(Pedra de Toque): Roldan, don’t you think it’s a risk to fall prey to the excessive sexuality, as set up by David Haize, in the As Três Viagens… [The Three Journeys of David Haize]…, in the name of pleasure, even that, with aging and the powerlessness it brings, we might become more frustrated with what we lose than we would be if our drive was (as it is in many men and women) refrained?
(Rod Roldan-Roldan) If it’s a risk, in terms of literature, I don’t know. I can only say that sexuality – as well as with authors like Henry Miller and D. H. Lawrence, for instance – is the trademark of Roldan-Roldan, as well as identity and exile. In the other hand, David Haize is a hedonist and he will be one until his death.
(Pedra de Toque): What is the novelty you postulate for us? You reject socialism and capitalism… Would this novelty you promote be a new “old” “third way”? Would it be utopia or what exactly?
(Rod Roldan-Roldan) I don’t believe this is a utopia, although human being remains too backward. Yes, perhaps a “new old third way”. Neither the totalitarian Stalinism and Maoism nor the dictatorship of capital, that is to say, the subordination of social welfare to the abusive and unfair rules of neoliberalism, rules that look down at ethics, morals and humanist values.
(Pedra de Toque): Just in case we didn’t have it clear, you postulate a fourth way? Neither socialist totalitarianism nor dictatorial capitalism or the pretentious neoliberalism? Is this what you mean? What would you call this new pathway?
(Rod Roldan-Roldan) Yes. Exactly. Perhaps we may call it simply humanism, a term that is being used.

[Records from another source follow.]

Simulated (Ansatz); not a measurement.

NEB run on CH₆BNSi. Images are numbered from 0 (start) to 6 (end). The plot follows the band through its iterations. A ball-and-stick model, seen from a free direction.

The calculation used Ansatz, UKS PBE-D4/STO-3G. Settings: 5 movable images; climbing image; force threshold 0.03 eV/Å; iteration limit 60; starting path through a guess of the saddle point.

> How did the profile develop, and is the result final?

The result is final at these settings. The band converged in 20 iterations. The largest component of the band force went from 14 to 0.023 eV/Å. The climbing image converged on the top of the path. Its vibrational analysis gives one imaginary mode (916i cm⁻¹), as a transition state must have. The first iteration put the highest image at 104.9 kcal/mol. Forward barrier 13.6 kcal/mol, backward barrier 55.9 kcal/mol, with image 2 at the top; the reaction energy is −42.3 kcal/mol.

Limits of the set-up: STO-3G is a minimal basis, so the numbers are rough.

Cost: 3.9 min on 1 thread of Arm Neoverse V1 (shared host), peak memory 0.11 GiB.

(Pedra de Toque): How do you consider our civilization? Are we Western? Brazilian? Latin-American? Or do you see any other ideological vessel in which our people could be included and feel more comfortable in terms of culture?
(Rod Roldan-Roldan) We’re Latin-American (although the Andean countries are one thing, those from the south cone are another thing and those from the Atlantic – Brazil, Venezuela, Guianas and the Caribbean – are something different), we’re a subdivision of the Western civilization. A Brazilian man differs a lot culturally from a European man. In other words, the Brazilian culture and civilization are different from those of Europe and also from those of the United States.
(Pedra de Toque): What is the film you never get enough of watching?
(Rod Roldan-Roldan) As a movie buff, there are many. If I were to choose only two, I would go for The Leopard, by Visconti, and Last Year at Marienbad, by Resnais. I would also remark the revolutionary masterpiece, both in form and content, and that seldom is among the best of all times: Dogville, by Lars von Trier; the extraordinary Burn, by Pontecorvo (one of the greatest political films ever made) and Ana and the Wolves, by Saura, a unique metaphor on Franco dictatorship.
(Pedra de Toque): What’s the best Brazilian film director in your opinion? Once you follow the Brazilian movies.
(Rod Roldan-Roldan) Nowadays, Kleber Mendonça Filho. Neighboring Sounds and Aquarius have brought to the screens what Brazil insists in not watching. But, sure, I can’t fail to mention Walter Salles, who I respect too much both as a filmmaker and a human being.
(Pedra de Toque): Do you have many influences from the seventh art in your writing, or life and other arts also bring interesting things?
(Rod Roldan-Roldan) The silver screen exercises a predominant influence in my work. My books are essentially cinematographic. But painting also fascinates me. Painters like Giotto, Bosch, Bruegel (The Younger and the Elder), Caravaggio, Goya, Van Gogh, Munch, De Chirico and Edward Hopper, and the Chinese classic painting stimulate my imagination. As well as music. From Bach to Beethoven and Mozart; from Stockhausen to Luciano Berio and Pendericki; from Caballé and Hvorostovky to Léo Ferré and Elomar. The emotion provoked by music is so intense that I can’t hear music when I’m writing, because it takes me out of my creation; I first need to hear a given music before starting to write. And, obviously, literature. Many writers have somehow influenced me. Also life, for sure. Life, good or bad, life that pulses, vibrates, trembles, boils up, roars and blows up around me. Life with its urgency to be lived intensely before it comes to an end. Yes, life: Mankind and the human condition. I mean, I’m always in love with art and life.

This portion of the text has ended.